The National Association of Realtors announced last Wednesday that total existing-home sales — which are completed transactions that include single-family homes, town-homes, condos, and co-ops — increased 0.6 percent in April to a seasonally adjusted annual rate of 4.97 million units. This is the highest level in more than three years.
Last Thursday, the U.S. Department of Commerce reported that purchases of new homes, measured by contracts signed, increased 2.3 percent to a seasonally adjusted 454,000-unit annual pace last month, compared to the revised March rate of 444,000 units. This is the second best level since July 2008. Home sales are up 29.0 percent compared to April 2012.
Unsurprisingly, this increase in sales has led to a corresponding increase in prices. Home prices increased 1.9 percent in the first quarter of 2013, according to the latest Federal Housing Finance Agency report. This is the seventh consecutive quarterly rise in the purchase-only, seasonally-adjusted index.
The latest reading from the Standard & Poor’s/Case-Shiller index showed a 10.9 percent jump in home prices in the year to March. The national composite rose by 10.2 percent over the last four quarters, and all 20 cities posted positive year-over-year growth.
Due to the rebound in home prices, Trulia has launched a feature called Trulia Bubble Watch. The new housing market indicator tracks whether home prices are in or nearing bubble territory by measuring how home prices are valued relative to their fundamentals. It gauges the housing market across the nation by looking at 100 of the largest metro areas. The feature was launched in part to counteract reports that a new housing bubble could be growing.

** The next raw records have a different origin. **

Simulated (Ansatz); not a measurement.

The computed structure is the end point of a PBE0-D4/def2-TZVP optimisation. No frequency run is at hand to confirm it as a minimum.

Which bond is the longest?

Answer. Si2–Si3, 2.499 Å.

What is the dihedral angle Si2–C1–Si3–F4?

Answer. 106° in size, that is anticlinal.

According to Trulia, national home prices are still 7 percent undervalued. In comparison, the housing bubble of yesteryear saw home prices become overvalued by almost 40 percent in the first quarter of 2006. After the bubble popped, home prices became 15 percent undervalued in the fourth quarter of 2011.
However, certain areas of the country are seeing houses become overvalued. The Trulia Bubble Watch finds that eight of the 100 largest metro areas have home prices above their fundamental value, with half of those being located in California. Topping the list is Orange County, where Trulia reports that home prices are 9 percent overvalued. This compares against 71 percent overvaluation when prices peaked locally in 2006.
Jed Kolko, chief economist at Trulia, suggests that if prices keep rising as fast as they are right now, the nation could experience another bubble within the next few years. However, he argues that home prices are unlikely to keep rising for three primary reasons:
First, tight inventory is one of the primary reasons prices are rising as fast as they are. Construction has been generally slow to recover and inventory has been slow to build. Part of the price increase can be explained by competitive bidding on a relatively limited supply of homes. As inventory expands, price increases will slow.
Second, a near-zero interest rate environment has helped drive down mortgage prices and increase buying power. Historically low interest rates have begun to edge up over the past few months and are expected to increase further, especially as the Fed looks to taper quantitative easing and eventually tighten policy.
Third, Kolko argues that investor interest in housing will fade as undervalued inventory diminishes. Increasing prices will drive out investors who are uninterested in purchasing homes in overvalued markets.